Battery Storage a Game Changer in Energy Revolution

Lower costs of solar systems are helping the green energy revolution push forward but it’s the battery storage technology that’s really taking the movement to another level. Utility companies far and wide big and small see the potential of renewable energy suppliers with a quality battery storage system. Energy storage technology is really where a big paradigm shift can occur. Arizona plans to have 450 MW of battery storage available by 2021 and a additional 400 MW by 2025 so they can use stored solar energy for high demand times in the evening. These projects are also allowed to use the 30% federal tax incentive so there’s a high upside.

Renewable energy resources, boosted by robust battery deployments, will most likely become the primary source of generation of electricity in the United States over the next 10 years. Reluctance appears to be giving way as proactive and innovative solutions are brought to the market. More and more utilities are placing solar and storage on their near-term and long-term road maps!

Study Shows Wind and Solar More Cost Effective than Coal

According to a new report from Energy Innovation it would be cheaper to build new solar and wind plants compared to keeping 74% of US coal plants running. “This is not a fantasy of a supercomputer. This is really what’s happening today,” said Eric Gimon, a senior fellow at Energy Innovation. “The crossover between new renewable and coal running costs is just one important part of shutting down existing coal plants. Any decision on how to proceed will require further modeling of grid impacts and alternative sources of reliability services.” This study is meant to start the beginning of a larger conversation among policymakers, regulators, and utilities about transition plans and what justifications remain for continuing to use increasingly cost-ineffective coal. 

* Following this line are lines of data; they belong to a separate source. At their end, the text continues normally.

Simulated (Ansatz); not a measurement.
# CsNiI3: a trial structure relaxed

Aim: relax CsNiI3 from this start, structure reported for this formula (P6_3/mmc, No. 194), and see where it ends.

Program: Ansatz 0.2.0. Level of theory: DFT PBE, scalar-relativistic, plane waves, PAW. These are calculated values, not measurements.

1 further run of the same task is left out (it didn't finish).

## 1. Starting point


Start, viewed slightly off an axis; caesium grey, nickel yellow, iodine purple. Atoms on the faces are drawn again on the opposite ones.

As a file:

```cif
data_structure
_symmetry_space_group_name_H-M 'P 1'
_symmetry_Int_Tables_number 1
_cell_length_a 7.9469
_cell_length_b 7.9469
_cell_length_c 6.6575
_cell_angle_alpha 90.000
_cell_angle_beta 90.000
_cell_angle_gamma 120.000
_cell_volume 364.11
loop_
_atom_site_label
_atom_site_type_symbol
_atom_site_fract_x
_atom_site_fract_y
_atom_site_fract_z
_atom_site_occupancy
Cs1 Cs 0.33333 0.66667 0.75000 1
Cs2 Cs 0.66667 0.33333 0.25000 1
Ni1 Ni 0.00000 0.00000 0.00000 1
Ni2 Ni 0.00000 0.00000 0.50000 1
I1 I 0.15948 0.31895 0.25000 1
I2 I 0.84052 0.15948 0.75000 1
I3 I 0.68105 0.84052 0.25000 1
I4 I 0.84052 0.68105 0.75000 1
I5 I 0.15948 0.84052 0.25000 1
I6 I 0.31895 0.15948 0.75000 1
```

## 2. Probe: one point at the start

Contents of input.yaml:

“We hope that by looking at the local resources available, policymakers and other stakeholders can start to think about ways of creating transition plans for those coal communities at the same time that they’re considering new options,” said Mike O’Boyle, Director of Electricity Policy at Energy Innovation. “They need to start thinking today about how to achieve those savings. The longer they wait, the more money they leave on the table and the more harm they’re allowing to come to the environment.” This is a highly complex situation though because of the reality of the grid and all the intricacies that come along with it. However, it’s exciting to see a study come out like this because it’s further evidence toward the argument of ending our reliance on fossil fuels!

Struggling to Control PG&E

PG&E is hoping to use its bankruptcy to reduce its liabilities and become a more stable company. However, it looks like they may not have much control over the outcome. Investors, lawmakers, regulators and customers are trying to take the reins on the situation even though a judge has not even had a chance to look significantly into PG&E’s financials. Also, companies that sell power to PG&E are requesting that federal regulators intervene into the bankruptcy to make sure the utility can’t renegotiate its contracts with suppliers. It’s a pretty messy situation when the California Public Utilities Commission starts studying options that include breaking up PG&E, which serves 16 million people, or turning all or parts of it into a government-owned utility. “This is the most complicated and difficult decision environment I’ve ever seen for a bankruptcy case,” said Jared A. Ellias, a professor at the University of California’s Hastings College of the Law. “I can’t think of a bankruptcy that had this many powerful parties with unclear bargaining power.” All in all this is a very difficult situation with a lot of moving parts that will take years to fully resolve.